Excelsior 1914-15 8hp JAP V-Twin


MESSRS. BAYLISS, THOMAS and Co., the producers of the well-known Excelsior, have become famous for their big single, but for 1915 they propose to market an 8 h.p. twin as an additional model. The general lines of the machine do not depart radically from the previous single-cylinder models; in fact, the frame is exactly the same, but a twin 85.5 x 65 side-by-side valve J. A. P. engine supplies the motive power. The drive throughout is by chain, the front chain being totally enclosed while the rear chain is amply protected by metal shields. The three-speed counter-shaft Jardine gear is well fitted to a stout bottom bracket, and the holding-down nuts are easily accessible for chain adjustment. This type of Jardine gear comprises an enclosed kick-starter and a large diameter cork insert clutch, while a shock absorber is fitted on the engine-shaft.

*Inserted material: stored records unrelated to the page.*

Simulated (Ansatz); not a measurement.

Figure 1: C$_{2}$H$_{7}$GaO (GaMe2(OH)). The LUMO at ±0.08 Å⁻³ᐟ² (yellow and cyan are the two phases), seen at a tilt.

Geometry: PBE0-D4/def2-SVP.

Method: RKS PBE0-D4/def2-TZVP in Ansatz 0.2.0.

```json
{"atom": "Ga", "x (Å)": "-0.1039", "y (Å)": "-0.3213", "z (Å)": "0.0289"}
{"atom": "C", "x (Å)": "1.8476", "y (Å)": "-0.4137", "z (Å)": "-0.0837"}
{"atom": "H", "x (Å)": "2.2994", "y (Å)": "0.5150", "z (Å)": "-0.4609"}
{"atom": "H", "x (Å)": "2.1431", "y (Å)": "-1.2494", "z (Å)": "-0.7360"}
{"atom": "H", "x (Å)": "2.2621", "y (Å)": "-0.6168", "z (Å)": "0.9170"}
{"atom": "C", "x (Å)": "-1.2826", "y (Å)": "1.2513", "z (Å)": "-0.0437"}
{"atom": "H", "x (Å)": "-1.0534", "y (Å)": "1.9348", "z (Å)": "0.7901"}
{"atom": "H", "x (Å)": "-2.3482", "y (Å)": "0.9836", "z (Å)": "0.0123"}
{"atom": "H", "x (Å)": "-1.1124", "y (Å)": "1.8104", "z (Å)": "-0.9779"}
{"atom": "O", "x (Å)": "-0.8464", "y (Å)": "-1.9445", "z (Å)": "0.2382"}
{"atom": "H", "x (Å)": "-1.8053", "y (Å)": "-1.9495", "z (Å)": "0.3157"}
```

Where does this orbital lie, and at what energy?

The engine is fed by an Everest automatic carburetter which has been adopted after a year's trial on a single-cylinder model, and oil is supplied through a Best and Lloyd semi-automatic drip feed lubricator. Not the least important item on a big twin is the tank capacity, and the Excelsior boasts a two-gallon petrol tank, with provision for half-a-gallon of lubricating oil, while a reliable petrol gauge is fitted in the top. Mudguards with deep and full valances are used, and, in combination with foot boards shielded in front and below by a neat underscreen should keep the rider dry and clean.

Sound Wheel Construction.

Brampton spring forks are included, and the rear brake acts on the internal V of a dummy brake rim so as to facilitate wheel removal.

The wheels themselves are fine pieces of work. Cycle car rims are used capable of taking either 2½in. or 3in. tyres, and ten-gauge spokes employed to attach them to the hubs, which are oil retaining and mud proof, and run on very large diameter ball races. The Splitdorf magneto will be carried in front of the engine, but protected by the footboard screen. Throughout, the fittings are very sturdy, and the machine looks a first-class heavy passenger vehicle and should make a good showing when trials once more come into vogue.

The Motor Cycle, December 17th, 1914. p683.